South Sudan brushes aside Khartoum’s complaint to UNSC
August 30, 2011 (NAIROBI) – The Sudanese government on Tuesday sent a letter to the United Nations Security Council (UNSC) accusing South Sudan of supporting rebels in South Kordofan and Darfur, a charge Juba has categorically denied.
Recrimination and tension have defined the relations between north and South Sudan since the latter declared independence from Sudan in July this year per a vote promised under 2005’s peace deal which ended more than two-decades of civil war between the two sides.
The north-south border state of South Kordofan descended into a state of war since early June between Sudan Armed Forces (SAF) and fighters of the Sudan People’s Liberation Movement North (SPLM-N), an offshoot of the party that rules South Sudan.
SPLM-N fighters are mostly affiliated to South Kordofan’s Nuba population which largely sided with the south during the war.
The letter sent by Sudan’s foreign minister Ali Karti spoke of the commitment demonstrated by GoS in implementing the peace deal’s provisions in contrast with “recurring” violations by the Government of Southern Sudan (GoSS) of the same deal.
“The positions of the Republic of South Sudan (RoSS) have always been hostile towards Sudan,” the letter alleged. The letter went on to say that the hostilities are represented in the “continued” sheltering and support rendered by RoSS to Sudan’s rebel groups in the western region of Darfur and South Kordofan.
It also cited allegations of numerous violations of the peace deal, including GoS’s deployment of 2500 soldiers in the hotly contested region of Abyei under the guise of police forces, failure to disarm its fighters in South Kordofan or withdraw them behind the 1956 border strip, sponsoring a conference this month to mobilize rebels in South Kordofan and Darfur to topple the Sudanese government through armed struggle.
“The government of RoSS has been standing behind all hostile actions in South Kordofan and supports them with arms and [military] machinery,” Sudan’s letter said.

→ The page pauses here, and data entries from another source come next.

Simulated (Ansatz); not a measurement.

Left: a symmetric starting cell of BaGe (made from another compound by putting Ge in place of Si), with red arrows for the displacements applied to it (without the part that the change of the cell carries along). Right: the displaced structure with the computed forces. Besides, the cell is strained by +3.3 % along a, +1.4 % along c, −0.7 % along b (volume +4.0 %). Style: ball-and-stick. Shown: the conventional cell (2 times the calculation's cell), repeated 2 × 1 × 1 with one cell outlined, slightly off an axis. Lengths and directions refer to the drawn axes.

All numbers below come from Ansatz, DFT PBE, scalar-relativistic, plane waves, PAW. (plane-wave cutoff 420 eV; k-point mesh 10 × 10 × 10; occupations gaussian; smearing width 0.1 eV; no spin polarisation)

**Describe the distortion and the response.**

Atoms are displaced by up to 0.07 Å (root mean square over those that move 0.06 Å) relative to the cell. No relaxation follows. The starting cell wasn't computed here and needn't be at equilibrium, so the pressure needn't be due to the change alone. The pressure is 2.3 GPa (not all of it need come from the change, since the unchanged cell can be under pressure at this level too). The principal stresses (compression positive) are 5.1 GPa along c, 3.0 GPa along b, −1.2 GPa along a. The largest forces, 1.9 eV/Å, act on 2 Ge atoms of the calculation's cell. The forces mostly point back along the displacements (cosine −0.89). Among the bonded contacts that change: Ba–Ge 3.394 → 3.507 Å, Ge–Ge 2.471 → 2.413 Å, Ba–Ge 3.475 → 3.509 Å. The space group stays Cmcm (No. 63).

It further claimed that RoSS continues to “incite the SPLM-N to wage a proxy war” in South Kordofan.
Sudan encouraged the UNSC to harness its jurisdictions to bring South Sudan to commit to the agreements signed between the two states and cease support for Darfur and South Kordofan’s rebels.
In response, South Sudan has denied Sudan’s accusation, suggesting that the blame for South Kordofan’s troubles rests solely on Khartoum’s shoulders.
“There is no element of truth whatsoever in Sudan’s accusations,” South Sudan’s information minister Barnaba Marial Benjamin told Sudan Tribune on Tuesday.
Benjamin said that Khartoum has only itself to blame for South Kordofan’s war because it failed to implement the popular consultation vote in the area as stipulated under the peace agreement with South Sudan.
South Sudan’s minister vowed that his country would respond to the letter at the UNSC because the complaint has no justifications.
“The Sudanese government is bombing civilians in South Kordofan, how do we come in?” he asked.
International groups blamed aerial bombardment carried out by Sudan’s army for numerous causalities in the area.
According to Human Rights Watch and Amnesty International, their researchers led a week-long mission to the area in late August and were able to establish that SAF had carried out 13 air strikes in Kauda, Delami and Kurchi areas where at least 26 civilians were killed and more than 45 others injured since mid-June.
Sudan’s president Omer hassan Al-Bashir recently announced a two week-long unilateral ceasefire in South Kordofan as political settlement to the conflict remained elusive.
But the Sudanese army on Monday reported it had clashed with SPLM-N rebels in few areas, accusing the rebels of attempting to exploit the ceasefire.
SPLM-N’s secretary-general Yasir Arman said that Al-Bashir’s ceasefire is a public relations stunt aiming to hoodwink the international community and prepare the ground for a military offensive.
Today the US called on Khartoum to respect its own declared truce.
“The United States is deeply concerned about reports of continued Sudanese Air Force bombings of civilian areas in Southern Kordofan,” despite the truce, State Department spokeswoman Victoria Nuland said.
UN reports accused the Sudanese army and its allied paramilitary forces of committing wide-ranging atrocities in South Kordofan, including “extrajudicial killings, arbitrary arrests and illegal detention, enforced disappearances and attacks against civilians.”
The UN said the allegations, if substantiated, could amount to crimes against humanity or war crimes. The Sudan government labeled the report as biased.